Chủ Nhật, 9 tháng 3, 2014

Weekend Research

Work

Did a little research over the weekend on the subject of lighting models in relation to performance. There is an argument for implementing something like a cluster deferred lighting renderer which has the potential to reduce the 'lighting/shadow cost' which was the route cause of the present performance issues. Alas such an implementation (done correctly) will require an upgrade to DirectX11 and a new deferred rendering pipeline which combined would take a few months of dedicated coding. That is, nothing else would get done while this work happened, and the kicker would be that some users will not even notice the difference, aside from some frame rate changes and the benefit of adding thousands of lights without a performance hit.  It is a thankless task that has more long-term benefits than short term goodies.

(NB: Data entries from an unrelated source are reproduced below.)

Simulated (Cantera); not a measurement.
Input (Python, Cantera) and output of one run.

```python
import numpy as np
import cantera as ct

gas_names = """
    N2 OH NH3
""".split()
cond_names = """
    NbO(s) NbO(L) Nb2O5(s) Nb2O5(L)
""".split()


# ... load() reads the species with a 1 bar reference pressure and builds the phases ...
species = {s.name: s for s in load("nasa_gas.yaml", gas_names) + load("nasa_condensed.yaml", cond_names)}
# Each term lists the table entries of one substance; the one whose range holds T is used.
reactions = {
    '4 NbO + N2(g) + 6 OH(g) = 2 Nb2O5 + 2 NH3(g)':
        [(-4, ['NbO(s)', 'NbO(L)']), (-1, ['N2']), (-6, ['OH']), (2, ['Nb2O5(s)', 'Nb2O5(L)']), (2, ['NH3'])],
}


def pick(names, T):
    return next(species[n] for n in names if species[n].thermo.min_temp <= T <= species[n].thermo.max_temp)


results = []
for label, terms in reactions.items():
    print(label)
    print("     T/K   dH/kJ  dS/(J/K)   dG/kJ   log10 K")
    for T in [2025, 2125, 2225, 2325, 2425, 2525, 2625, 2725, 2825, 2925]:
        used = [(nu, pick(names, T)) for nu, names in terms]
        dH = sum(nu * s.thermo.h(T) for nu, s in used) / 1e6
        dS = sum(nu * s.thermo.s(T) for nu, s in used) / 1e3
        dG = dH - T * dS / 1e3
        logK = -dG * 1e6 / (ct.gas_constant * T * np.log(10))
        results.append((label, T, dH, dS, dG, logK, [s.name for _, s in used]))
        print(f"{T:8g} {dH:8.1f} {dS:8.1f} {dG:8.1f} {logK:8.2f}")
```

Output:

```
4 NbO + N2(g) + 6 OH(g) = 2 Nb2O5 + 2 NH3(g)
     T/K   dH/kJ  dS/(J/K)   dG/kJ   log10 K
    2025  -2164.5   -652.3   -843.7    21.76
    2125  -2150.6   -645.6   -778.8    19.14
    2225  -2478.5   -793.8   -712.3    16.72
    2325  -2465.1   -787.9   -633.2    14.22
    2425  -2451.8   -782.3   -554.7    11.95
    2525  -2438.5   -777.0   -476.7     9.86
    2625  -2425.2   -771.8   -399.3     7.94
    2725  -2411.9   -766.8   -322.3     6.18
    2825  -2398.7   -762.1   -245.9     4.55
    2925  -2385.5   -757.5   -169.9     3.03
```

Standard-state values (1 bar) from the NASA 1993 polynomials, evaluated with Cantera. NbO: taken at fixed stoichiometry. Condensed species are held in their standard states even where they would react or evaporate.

I expect everyone wants performance yesterday so will not be willing to sanction a six month sabbatical while Lee buggers off to re-write the entire graphics engine. To that end, the smart course is to finish the optimization work on the DX9 engine and get it as fast as it needs to go, so that when we do upgrade to DX11, we still have a very good fall-back for those users still using Windows XP and Vista (DX11 won't work on those OS platforms I think). Moreover, DX11.2 only works with Windows 8.2. See the pattern ;)

Anyhoo, the reason for my quick weekend blog is to write down a small idea I had about the shadow system I am working on. Right now the fast entity shader (LOWEST) does not use the dynamic terrain shadow texture due to the relatively low resolution texture and the lack of any meta data in the shadow texture to work out whether to shade entities at higher elevations (i.e. the roof gets a shadow when it should not).

My simple (and fastish) idea is to feed in the texture holding the height map data of the terrain, which will give each XZ coordinate a world space height position. I then write how 'deep' the shadow pixel in the dynamic terrain shadow texture is instead of just black/white. From these two pieces of information, I can work out whether a single world space position of the entity is in or out of the shadow being cast.  I would have to increase the texture size of the dynamic shadow texture to get a better finish, and there is a concern that the extra per-pixel calculations and texture read might create some drag factor in terms of performance, but the theory is sound in my mind. It's not a lot of work and it would mean entities get 'almost' true shadowing, just as terrain and grass currently receives.

I have all day Monday to work on this, plus the other ideas I have, and the big job of getting it all on an Ultrabook as my meeting is over 100 miles away from my main machine. It's a good test however as GDC is even further and this trial run will be very revealing.

Play

And now, I will forget all that stuff and see if I can boot up Thief and continue my pilfering in the dark and rain soaked streets of what looks like London. It's possible they put Big Ben in there for the 'pending' UK tax breaks. It will be interesting to see UK developed titles in the next few years coming out with all manner of Britishness crow-barred in. The next time you play a fast paced zombie-horror blood-splat gore-fest shooter, and have to consume 'cream teas and buttered scones while affecting a cockney accent' to restore your health, you can blame the politicians of Europe! Interesting times!!